Posted on 12/03/2003 6:37:14 AM PST by jmstein7

A Republican staffer on the Senate Judiciary Committee was placed on administrative leave last week in the wake of a U.S. Capitol Police investigation into the release of memos describing strategies for Democrats to use regarding judicial nominees.

Committee Chairman Sen. Orrin Hatch (R-UT) told reporters he took the action because, "I am mortified that this improper, unethical and simply unacceptable breach of confidential files may have occurred on my watch."

Democrats on the committee have expressed outrage over the memos' release to the Wall Street Journal in which their strategy to delay and defeat President Bush's judicial nominees when they were in the majority was outlined. The memos detailed meetings with liberal groups like People for the American Way and NARAL who suggested which judges to block and the tactics to use against them.

Democrats have remained silent on the content of the memos, instead focusing on how they were obtained.

The unnamed staffer has denied the allegations to investigators. Some suggest that that there may have been no criminal activity at all, depending upon when the memos were obtained and considering their content.

It is believed that the memos came from the committee's servers, but it was not until the Republicans took control of the Senate in 2003 that the computers were segregated according to party affiliation. When the Democrats ruled the panel, the servers were accessible to all staffers.

Kay Daly, President of the Coalition for a Fair Judiciary told Talon News, "If Kennedy and Durbin have heartburn over some of these things, they should go see Patrick Leahy."
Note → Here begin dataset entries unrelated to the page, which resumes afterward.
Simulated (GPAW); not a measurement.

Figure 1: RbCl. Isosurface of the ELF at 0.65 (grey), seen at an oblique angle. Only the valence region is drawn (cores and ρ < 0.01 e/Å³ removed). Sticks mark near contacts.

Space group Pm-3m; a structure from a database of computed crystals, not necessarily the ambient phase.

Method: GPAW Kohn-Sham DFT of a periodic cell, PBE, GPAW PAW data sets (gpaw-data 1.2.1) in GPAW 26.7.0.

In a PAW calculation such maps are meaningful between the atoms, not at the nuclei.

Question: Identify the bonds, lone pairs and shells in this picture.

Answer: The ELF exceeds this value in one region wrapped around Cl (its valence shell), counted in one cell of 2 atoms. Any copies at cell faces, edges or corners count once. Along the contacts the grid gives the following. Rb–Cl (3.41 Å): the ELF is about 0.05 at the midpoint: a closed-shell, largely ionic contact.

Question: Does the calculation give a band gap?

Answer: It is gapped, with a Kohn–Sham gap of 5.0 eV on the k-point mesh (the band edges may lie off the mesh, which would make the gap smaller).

She pointed out that it was Leahy who opened up the servers when Democrats took control.

She added, "Hatch changed it back. If these were accessed when the Democrats were still in charge, no crime has been committed."

Daly praised the actions of the staffer who blew the whistle on what she considers unethical conduct by Senate Democrats.

She said, "This guy should be given a medal -- he's a hero, he saw wrongdoing and did something about it."

Daly asserts that the content of the memos describes unethical conduct, the most egregious of which is the racial and sexual discrimination against certain judicial nominees. Equally troubling to her is the NAACP's successful attempt to convince Senate Democrats to delay confirming judges to the 6th Circuit to assure that the landmark University of Michigan affirmative action case was decided in their favor.

Jonathan Stein of the Hofstra University Law Review believes that firing the staffer may be unconstitutional under whistleblower laws. He cites several cases to support his argument that the staffer's actions were consistent with his First Amendment Rights.

Gary Aldrich, a former FBI agent and whistleblower on the Clinton White House agreed, but was less certain of the legal basis for such a defense. Still, he urges the staffer to contact the Patrick Henry Center for Individual Liberty, of which he is president and founder for assistance.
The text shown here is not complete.